You are browsing the archive for threat hunting.

That’s a very fine Chardonnay you’re not drinking

August 26, 2019 in threat hunting


This post is vague on names, vendors, products. Simple reason: I don’t want to get sued.

However, I give you all the tools to go and find the vendors that abuse the trust ‘your’ users put in them.

Old Post

This post is an attempt to look at a threat that is often overlooked in our typical threat hunting scenarios: unintended data leakage.

Unintended means that users do not have any plan to steal a data and ruin a company. They simply lack the technical knowledge that would allow them to assess the risk of installing certain applications. Who am I kidding. It’s not only non-techies falling for it, but also more technical people as well. I saw evidence of the latter on a number of occasions. Yup, and the evidence includes yours truly.

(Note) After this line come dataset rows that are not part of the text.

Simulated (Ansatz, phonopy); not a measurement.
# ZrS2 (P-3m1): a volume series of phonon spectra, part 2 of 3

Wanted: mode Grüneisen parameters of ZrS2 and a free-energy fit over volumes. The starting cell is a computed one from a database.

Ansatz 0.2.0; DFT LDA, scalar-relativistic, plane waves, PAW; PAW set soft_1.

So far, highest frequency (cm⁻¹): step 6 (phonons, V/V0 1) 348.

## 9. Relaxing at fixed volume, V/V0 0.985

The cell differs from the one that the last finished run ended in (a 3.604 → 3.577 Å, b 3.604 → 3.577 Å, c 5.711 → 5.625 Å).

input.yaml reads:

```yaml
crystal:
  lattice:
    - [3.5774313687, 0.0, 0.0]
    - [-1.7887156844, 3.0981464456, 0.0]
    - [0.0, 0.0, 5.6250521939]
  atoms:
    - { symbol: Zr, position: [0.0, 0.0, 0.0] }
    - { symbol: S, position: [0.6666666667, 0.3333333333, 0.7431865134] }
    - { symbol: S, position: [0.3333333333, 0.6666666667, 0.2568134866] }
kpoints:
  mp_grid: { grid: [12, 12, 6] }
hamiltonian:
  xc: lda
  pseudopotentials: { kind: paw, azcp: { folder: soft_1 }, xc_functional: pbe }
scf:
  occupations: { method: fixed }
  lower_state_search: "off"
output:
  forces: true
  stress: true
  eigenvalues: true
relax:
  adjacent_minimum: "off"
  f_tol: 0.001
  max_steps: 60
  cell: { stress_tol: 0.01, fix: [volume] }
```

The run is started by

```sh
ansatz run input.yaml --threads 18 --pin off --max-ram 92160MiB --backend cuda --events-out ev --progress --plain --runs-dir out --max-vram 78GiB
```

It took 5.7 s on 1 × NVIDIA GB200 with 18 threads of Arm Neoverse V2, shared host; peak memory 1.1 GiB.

How do we leak data in an unintended way?

The simplest example is the auto-complete/auto-suggest functionality. As you type stuff in various search boxes (OS, browser address bar, search bar, etc.), the data is often sent key by key to some remote server instantly. In return, a suggested word can be provided and the editor can help us to type faster by ‘guessing’ what the next word will be. This is a great and handy functionality, but the risk is that you may accidentally paste something sensitive and hit Enter. It did happen to me on more than one occasion over the years. I tend to flip between many windows pretty quickly, and sometimes such automation mode fails me. Additionally, if I work between two different OSes e.g. Windows and MAC, and with many host/guest combos my strong habits on one OS don’t translate well to the others. As such, wrong combinations of keys lead to a booboo. I developed a habit now that I always look at the search box before I hit enter, but I wouldn’t say this is a foolproof solution…

We can argue that these are just accidents and can be handled quickly. I agree. I wanted to describe a trivial case before I go to a more interesting area: the software.

There is a group of software that relies on a heavy interaction with servers for a very simple reason: it works using the same principles like auto-complete/auto-suggest functionality, but applies it not to typed keys only, but pretty much everything that has a textual form.

By now, I guess you know what I am talking about — translation, and with a lower impact – spelling, and grammar correction software, text to speech, voice to text software, as well as many online document converters (e.g. DOC to PDF).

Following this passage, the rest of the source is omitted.